Tie-up with Queen Mary University
US law firm Paul Hastings has teamed up with Queen Mary to launch a year-long legal innovation internship open to the University’s law students.
Students on QMUL’s law in practice degree can now apply to spend a year interning in the firm’s practice innovation, knowledge and legal solutions department based in the London office.
The internship is open to one student for the time being who will be paid above London living wage for the year. The first intern has been recruited and starts this month.
The intern will work across the firm’s global practice groups experimenting with legal tech and tools to improve systems and workflows. It has been designed to help students learn about alternative career paths in law.

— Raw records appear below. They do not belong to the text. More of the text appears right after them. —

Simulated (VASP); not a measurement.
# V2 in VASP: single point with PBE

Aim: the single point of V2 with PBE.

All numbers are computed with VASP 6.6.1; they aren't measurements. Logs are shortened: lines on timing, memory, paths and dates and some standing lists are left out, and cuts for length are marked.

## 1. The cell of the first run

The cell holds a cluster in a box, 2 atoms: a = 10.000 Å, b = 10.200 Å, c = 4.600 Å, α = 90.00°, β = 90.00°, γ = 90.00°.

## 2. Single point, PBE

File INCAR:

Arun Birla, tax partner and chair of Paul Hastings’ London office, said: “The legal industry is currently undergoing a period of rapid technological transformation, and it’s vital that as a firm we stay on the forefront of this change — not just for our clients, but also to help develop the talent of tomorrow. We need to be creating multi-disciplinary practitioners for the future, and this is a great step forwards in achieving this.”
Dr Nigel Spencer of QMUL school of law added: “I am especially excited that Paul Hastings is offering our students a placement in the team which is helping to define what their ‘firm of the future’ looks like — working internationally across their firm, and experimenting with technologies and tools which will be applied to legal practice over the coming years.”
QMUL’s law in practice degree is a four-year course, or ‘sandwich degree’, in which students spend their third year completing a paid internship within a law firm. Alongside Paul Hastings, students have the option to work for Bindmans, Bryan Cave Leighton Paisner, Mishcon de Reya and Reed Smith, which, in 2015, was the very first law sandwich degree and comes with a guaranteed interview for a training contract.
That same year QMUL struck a deal with Norton Rose Fulbright which sees the firm cover the cost of two students’ fees for its energy law masters course, and offer them a two-week vacation scheme.